Summer of '69 (live acoustic) - Bryan Adams (mp3)
Bryan Adams was that slut in your high school no one admitted to bedding.
Words I’ve never heard uttered:
“Bryan Adams is my favorite all-time musician ever ever ever.”
Not once. I checked Snopes.com, and there's no record of anyone ever making this claim. Not male, female, or even a transgendered person in transition.
Recently, I heard a talking head point out that Mitt Romney had only won one single solitary popular election in his entire political career. That one-time victory to lead Massachusetts was the only time he ever won an election.
Bryan Adams is the Mitt Romney of pop rock.
Billboard named him #38 on their “Hot 100 50th Anniversary Charts.” That’s, like, #38 over 50 years of pop and rock and stuff. And you just know there were staffers in that room who saw Bryan Adams landing at #38 and threatened to burn down the building. “Fuck this. This is a joke. Bryan Adams shouldn’t be #338, much less #38 on this stupid list,” they surely said. "Hell will freeze over before we sign off on this." And then, predictably, like the wuss music nerds they were, they threw a Nerf ball at the glass meeting windows with righteous vitriol and accepted that hell would just have to freeze over.

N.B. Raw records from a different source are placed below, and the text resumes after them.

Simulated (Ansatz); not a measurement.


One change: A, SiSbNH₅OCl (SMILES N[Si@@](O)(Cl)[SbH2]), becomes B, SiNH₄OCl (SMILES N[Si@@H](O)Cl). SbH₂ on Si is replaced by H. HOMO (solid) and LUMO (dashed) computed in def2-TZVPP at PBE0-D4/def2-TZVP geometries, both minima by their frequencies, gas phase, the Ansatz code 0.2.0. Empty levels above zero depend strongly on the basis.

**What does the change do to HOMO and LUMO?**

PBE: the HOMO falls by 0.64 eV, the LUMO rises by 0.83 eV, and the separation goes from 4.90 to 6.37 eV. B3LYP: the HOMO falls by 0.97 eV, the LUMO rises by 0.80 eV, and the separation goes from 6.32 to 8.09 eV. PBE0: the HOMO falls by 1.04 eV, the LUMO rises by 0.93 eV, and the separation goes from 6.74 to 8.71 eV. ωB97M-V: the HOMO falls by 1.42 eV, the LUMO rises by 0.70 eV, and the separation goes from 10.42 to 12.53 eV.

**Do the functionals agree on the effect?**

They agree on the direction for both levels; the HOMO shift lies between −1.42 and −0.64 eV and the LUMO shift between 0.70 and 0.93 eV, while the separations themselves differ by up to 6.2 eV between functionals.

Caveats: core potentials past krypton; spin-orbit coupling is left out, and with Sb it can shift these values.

Meanwhile, no one in that room would actually defend him. Everyone would just sit quietly in their Billboard meeting room chairs, shrugging their shoulders and sharing those higher-than-thou looks of disgust. But, in their heads, quietly to themselves, they’d be humming the tune to “This Time" or "Summer of '69."
BA had 5 different albums go Platinum in the U.S. For roughly a decade, Canadians used BA songs instead of their national anthem when TV service was announcing the end of air time*.
If you know your cheesy pop music history, then you’ve already formed a theory on when the BA Train went off the rails, and it’s eight cute little words. You know it’s true. He did it for you. Somehow Morgan Freeman and Alan Rickman get away with participating in this farce, but BA gets forever damned to the fires of sellout hell.
Here’s the real problem with this theory: it assumes that at some point people loved them some Bryan Adams, and to the best of my memory and understanding, this simply isn’t true. He was never loved. People never sat around water coolers asking each other:
“Hey, you pick up that new Bryan Adams album yet?”No, that conversation never happened anywhere in the USA. We didn’t brag about it. We didn’t show him off. We carefully and sparsely placed him on mixtapes, more than prepared to act like it was a mock-ironic decision if someone dared question it.
“Shit, he’s got a new one?? When’d it come out?”
“Tuesday. There was a hundred of us camped out down at Record Bar Monday night waitin’ for the doors to open. We was so damn pumped.”
“It’s good, huh?”
“Oh man, everything you loved about Cuts Like a Knife and Reckless gets ramped up on this one. It’s just awesome.”
In fairness, this is probably the fate he deserved: popularity sans conviction.
Hell, I was one of his fans, and it’s taken me almost 500 words to even admit it. I buried it down here in the hopes that only a few people will mock me for it later.
It’s not like he was Debbie frappin’ Gibson or Tiffany or some shit. Yet how many rock stars of any stripe would inspire, by the mere mention of his name, another rock star to consistently lose his shit? You woulda thought Ryan Adams was being mocked for being Andy Gibb. BA never aided the Nazis. He never remade “Sergeant Pepper’s Lonely Hearts Club Band” as some horrifying ‘70s movie. He just sang poppy rock songs and sold out a few dozen times.
I like Bryan because he made it OK to shout out "Me and my baby in a 69!" at the top of your lungs, and adults didn't seem to mind. I like him because he seemed almost semi-normal in a business (especially in the '80s) when some kind of costumed get-up or big hair or wild makeup or funky fashion statements or massive and obvious drug addictions seemed mandatory to even get your foot in the door. I like him because he crafted a mean damn hook that sold 10 million albums no one will proudly claim.
Like. Not love. Because nobody wants to own up to that level of devotion when it comes to BA.
* -- Yes, kids, there was a time in our world when most television stations signed off the air for a majority of the early morning hours. And yes, I totally made up the part about Canadian TV sign-off song, but it wouldn't surprise me. Canada is funny like that.